McNeal says he trusts Williams today because of one conversation they had at the Al McGuire Center in Milwaukee following the 2007-08 season, when McNeal was thinking about entering the NBA draft. Williams asked McNeal to list his best qualities. McNeal, then 20 years old and with Big East Defensive Player of the Year and other honors on his résumé, had a long list of talents he believed would lead him to success at the next level. Williams told him he was wrong.

“He looked me in my eyes and he said, ‘You’re really not that talented, and you ain’t that athletic like some of these other NBA guys,'” McNeal says.

McNeal stayed in college for his senior year, establishing a Marquette career scoring record that still stands. He played briefly in the NBA and has forged a long professional career overseas, crediting Williams with giving him the honest assessment he needed to make him a better and more serviceable player.

“That changed our relationship as well, because he was one of the first people who cared wholeheartedly about me to tell me the honest truth,” McNeal says. “He’ll take you in an empty room, look you in the eye and tell you what he thinks, even if it makes you want to beat him up. I’ve heard him say it before: ‘You can probably kick my ass, but so what?’ Those are the ones that truly care.”

At Van Alstyne High School, about an hour north of Dallas, there are no statues of Williams or plaques commemorating his greatness. He wasn’t a high school superstar.

The legend of Williams really began on the day he left home following his high school graduation, when he accepted a role as an assistant coach/team manager at Navarro Junior College.

He didn’t have any coaching ties. He didn’t have any relatives who could open the door for him. He just had a dream.

“Nobody necessarily ever told me that I could, but nobody ever told me I couldn’t,” he says. “And as I’ve gotten older, I think the value of somebody telling me I couldn’t do it maybe was just as important as somebody telling me I could. And here’s why: Nobody put a ceiling on me but nobody put a floor on me either. So it was the mantra of, ‘You get what you earn.'”

The rest of the story has been chronicled plenty. He toiled as a student assistant at Navarro (where coach Lewis Orr gave the former Brent Williams the nickname “Buzz” in tribute to his energy) and Oklahoma City University, prior to a steady climb through the assistant ranks at UT Arlington, Texas A&M-Kingsville and Northwestern State.

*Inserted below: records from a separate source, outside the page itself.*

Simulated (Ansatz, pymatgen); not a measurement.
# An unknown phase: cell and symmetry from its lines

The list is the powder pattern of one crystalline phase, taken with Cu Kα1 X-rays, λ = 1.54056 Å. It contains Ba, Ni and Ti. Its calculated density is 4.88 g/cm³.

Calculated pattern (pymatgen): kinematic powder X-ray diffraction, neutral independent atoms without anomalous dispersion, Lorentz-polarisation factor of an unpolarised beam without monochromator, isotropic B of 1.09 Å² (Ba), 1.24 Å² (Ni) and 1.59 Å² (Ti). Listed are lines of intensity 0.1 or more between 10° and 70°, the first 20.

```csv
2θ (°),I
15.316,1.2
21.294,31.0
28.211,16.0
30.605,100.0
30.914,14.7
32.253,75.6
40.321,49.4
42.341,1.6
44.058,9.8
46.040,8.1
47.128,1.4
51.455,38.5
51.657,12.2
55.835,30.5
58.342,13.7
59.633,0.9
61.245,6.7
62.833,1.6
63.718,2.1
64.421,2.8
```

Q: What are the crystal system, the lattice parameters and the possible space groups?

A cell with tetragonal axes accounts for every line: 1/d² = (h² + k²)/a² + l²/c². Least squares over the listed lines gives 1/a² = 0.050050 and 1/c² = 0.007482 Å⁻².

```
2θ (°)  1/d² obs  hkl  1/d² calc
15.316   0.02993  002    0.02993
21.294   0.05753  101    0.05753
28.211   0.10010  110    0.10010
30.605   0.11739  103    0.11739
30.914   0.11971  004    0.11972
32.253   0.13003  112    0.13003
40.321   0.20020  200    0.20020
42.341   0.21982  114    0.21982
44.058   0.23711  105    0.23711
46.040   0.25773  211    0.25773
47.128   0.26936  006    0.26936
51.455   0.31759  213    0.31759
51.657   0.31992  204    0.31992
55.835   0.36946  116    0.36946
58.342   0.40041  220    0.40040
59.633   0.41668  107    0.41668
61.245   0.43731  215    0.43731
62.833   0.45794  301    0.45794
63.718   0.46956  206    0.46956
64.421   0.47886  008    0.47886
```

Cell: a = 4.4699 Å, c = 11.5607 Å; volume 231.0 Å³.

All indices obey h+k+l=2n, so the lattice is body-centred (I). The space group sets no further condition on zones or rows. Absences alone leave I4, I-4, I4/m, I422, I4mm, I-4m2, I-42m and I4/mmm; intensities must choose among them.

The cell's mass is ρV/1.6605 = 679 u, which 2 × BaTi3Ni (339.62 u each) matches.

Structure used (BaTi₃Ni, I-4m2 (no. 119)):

The first big break came under Layer at Colorado State, and then he went on to his first stint at Texas A&M as an assistant to Billy Gillispie from 2004-2006. A head-coaching opportunity was next at New Orleans, which Williams left after one season to become an assistant under Crean at Marquette (UNO, still recovering from the impact of Hurricane Katrina, was undergoing major resource challenges at the time). Williams took over head-coaching duties after Crean departed for Indiana, and Williams’ time coaching the Golden Eagles included five NCAA appearances in six seasons and three trips to the second weekend. He made three more NCAA trips in five seasons at Virginia Tech. Now, at age 46, he’s back in College Station after a flirtation between school and coach that seemed months in the making.

“My trajectory in my career is atypical in every sense of the word,” Williams said upon his introduction in April. “There’s no way that you could have ever predicted that I would have had the opportunities that I’ve had, including this one.”

In some ways, Texas A&M figures to be his deepest challenge, at a school where football is the clear and undisputed king and in a league with six Final Four coaches (John Calipari, Bruce Pearl, Frank Martin, Ben Howland, Rick Barnes, Tom Crean) and two top-5 preseason teams (Kentucky, Florida) with which to contend. Early SEC predictions for 2019-20 have the Aggies uniformly in the league’s second division. He’s going to need some time.

In spite of that, Williams will not dismiss the notion of this program as an eventual national championship contender, which is saying something at a school that has never advanced beyond the Sweet 16.

“I think all of the foundation is in place,” he said upon his introduction. “The facilities — I haven’t been to every place in the country, but I would say that these facilities are as good as anywhere in the country. I think that this league speaks for itself not just from the basketball category that we were speaking of earlier, but all of athletics. I think this state is heavily populated with really, really good players that have been coached at a very high level at a young age. So I think all of the ingredients may be a recipe to advance in the NCAA tournament and have a chance to play the first weekend in April.”

College Station may not be totally foreign to Buzz Williams, but it’s changed quite a bit since he left in 2006.

A coach known for his meticulous preparation, he finds himself lost while trying to locate the venue for his high school-age son’s basketball practice.

“Hey, Coach,” Williams says to someone on the phone. “I’m here in the parking lot but I can’t seem to find the place.”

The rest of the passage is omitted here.